Apple A8 Benchmarked

Pneumothorax · Sep 30, 2014

CHADBOGA said:
Considering how the A7 wowed everyone and the A8 has the benefit of a shrink, this is overall a pretty disappointing effort in my view.

What happened to all that ARM magic pixie dust that was supposed to leave Intel & x86 in its wake?

On the basis of the A8, I don't see ARM challenging x86 on the desktop, anytime soon.

Yup, I enjoy arguing all day with the Apple zealots on macrumors who treat the Ax series like the 2nd coming of the CPU. They all believe that in 1-2 generations Apple's cpu will blow away Intel's best mobile cpu. The moment Apple puts a craptastic ARM cpu in their Macbook is the day I stop buying their laptops.

Burpo · Sep 30, 2014

"A total of up to 13 Broadwell-U series processors, the processor will also be used for a new generation of Apple MacBook Air."

http://chinese.vr-zone.com/129253/intel-will-announced-broadwell-u-14nm-cpu-in-ces-2014-09292014/

Eug · Sep 30, 2014

Eug said:
The results seem to be similar for GFXbench 3.0 too, so I guess they did work for native on-screen resolution. This is from AnandTech's review:

Notice how much slower the 6 Plus performs. This is a factor of two difference.

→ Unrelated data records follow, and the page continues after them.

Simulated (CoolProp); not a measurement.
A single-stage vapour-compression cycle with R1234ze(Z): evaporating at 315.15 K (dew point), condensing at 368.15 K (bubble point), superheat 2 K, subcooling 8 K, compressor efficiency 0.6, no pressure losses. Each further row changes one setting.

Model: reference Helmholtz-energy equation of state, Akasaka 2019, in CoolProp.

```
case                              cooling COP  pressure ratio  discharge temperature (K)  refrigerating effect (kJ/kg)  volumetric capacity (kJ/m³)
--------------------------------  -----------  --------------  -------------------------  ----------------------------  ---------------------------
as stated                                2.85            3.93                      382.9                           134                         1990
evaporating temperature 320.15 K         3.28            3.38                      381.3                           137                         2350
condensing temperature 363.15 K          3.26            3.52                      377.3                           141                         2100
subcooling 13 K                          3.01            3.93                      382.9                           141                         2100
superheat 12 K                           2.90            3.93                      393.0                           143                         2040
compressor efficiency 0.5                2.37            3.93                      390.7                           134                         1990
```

I wonder what this means for the iPad Air 2, if anything.

The iPhone 6 Plus has a resolution that is lower than the iPad Air's 2048x1536 (although with the Air, there is no constant downsampling like there is with the 6 Plus). Will the A8 in the iPad Air 2 be significantly faster clocked? Or will the Air 2 actually get an A8X?

Actually, I'm thinking neither, and that the Air 2 will be only slightly faster clocked, with no A8X upgrade.

Nothingness · Oct 1, 2014

Woot SPECint results! That's great. Found this (and verified the results):

http://investorshub.advfn.com/boards/read_msg.aspx?message_id=106776907

the performance improves better for SPEC (~21% geomean) than for Geekbench (~13% geomean)

It seems the tweaks Apple has made to its CPU are benefiting more larger workloads.

Eug · Oct 1, 2014

Nothingness said:
Woot SPECint results! That's great. Found this (and verified the results):

http://investorshub.advfn.com/boards/read_msg.aspx?message_id=106776907

It seems the tweaks Apple has made to its CPU are benefiting more larger workloads.

Uh, this is from AnandTech's review. You may as well link the original article. 😛

http://www.anandtech.com/show/8554/the-iphone-6-review/3

Keeping in mind that A8 is clocked 100MHz (~7.7%) higher than A7, all of the SPECint2000 benchmarks show performance gains above and beyond the clock speed increase, indicating that every benchmark has benefited in some way. Of these benchmarks MCF, GCC, PerlBmk and GAP in particular show the greatest gains, at anywhere between 20% and 55%. Roughly speaking anything that is potentially branch-heavy sees some of the smallest gains while anything that plays into the multiplication changes benefits more.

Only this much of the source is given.